Making lists is easy: scratch your head, Google around for
a few hours, ask your friends, confirm your prejudices.
Making a credible, compelling selection of people aged 35
and under who are truly helping to set a new agenda for South
Africa is a different story — especially when you are trying not
to repeat yourself.
Nine out of 10 people profiled in the Mail & Guardian's 2011
line-up of 200 Young South Africans are new to the list, which
is the product of the combined talents of our in-house research
team and an avid bunch of social-media contributors, who
weighed in on our website, along with Facebook and Twitter.

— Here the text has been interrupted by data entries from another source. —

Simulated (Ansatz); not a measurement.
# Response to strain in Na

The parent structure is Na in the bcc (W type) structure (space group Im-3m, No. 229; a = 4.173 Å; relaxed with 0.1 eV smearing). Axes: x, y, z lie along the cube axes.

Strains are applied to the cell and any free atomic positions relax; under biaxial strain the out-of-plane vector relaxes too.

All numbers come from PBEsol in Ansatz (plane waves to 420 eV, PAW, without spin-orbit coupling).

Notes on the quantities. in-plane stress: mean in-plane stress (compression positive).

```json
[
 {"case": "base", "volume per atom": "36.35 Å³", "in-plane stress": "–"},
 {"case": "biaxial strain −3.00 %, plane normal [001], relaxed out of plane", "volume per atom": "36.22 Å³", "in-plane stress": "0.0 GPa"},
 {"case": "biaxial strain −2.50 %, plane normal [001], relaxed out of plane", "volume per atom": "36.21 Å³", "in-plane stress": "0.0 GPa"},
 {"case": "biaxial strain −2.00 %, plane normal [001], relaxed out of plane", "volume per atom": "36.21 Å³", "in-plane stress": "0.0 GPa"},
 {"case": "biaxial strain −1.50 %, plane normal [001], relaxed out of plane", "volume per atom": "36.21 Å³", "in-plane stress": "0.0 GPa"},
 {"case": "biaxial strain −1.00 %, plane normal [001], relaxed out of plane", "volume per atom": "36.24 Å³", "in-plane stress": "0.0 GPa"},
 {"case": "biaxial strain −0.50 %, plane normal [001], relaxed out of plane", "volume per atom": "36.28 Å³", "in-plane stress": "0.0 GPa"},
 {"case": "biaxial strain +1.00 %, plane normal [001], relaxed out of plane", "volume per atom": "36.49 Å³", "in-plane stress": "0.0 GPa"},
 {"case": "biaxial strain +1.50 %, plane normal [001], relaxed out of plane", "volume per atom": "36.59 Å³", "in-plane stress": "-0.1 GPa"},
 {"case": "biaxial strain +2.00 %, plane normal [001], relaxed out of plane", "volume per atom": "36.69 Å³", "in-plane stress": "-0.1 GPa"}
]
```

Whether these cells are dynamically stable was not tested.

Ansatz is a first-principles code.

In the end we chose them for their impact, their creativity
and the resonance of their values with the project of building
the South Africa that we all want to live in: vibrant, prosperous,
equitable, diverse and hungry for the challenges of growth
and change.
I think that excitement is reflected better than ever this
year in the writing, design and photography that showcases
all 200. Crucially too, we have greatly sharpened up the 200
Young South Africans website (YSA2011.mg.co.za), providing
enhanced tools for them to stay in touch with each other, and
with you.
We are a young democracy, that is to say, an incomplete
one. We have a demographic youth bulge of unemployed and
poorly educated people. The youth of South Africa are often
cast in baldly negative terms, alternatively they are celebrated
with uncomplicated enthusiasm.
The M&G 200 cuts through the clichés to find our most
thrilling potential precisely where it emerges from a context
full of challenge, bewilderment and opportunity.
It is not an easy project, but it may be the one we enjoy
most.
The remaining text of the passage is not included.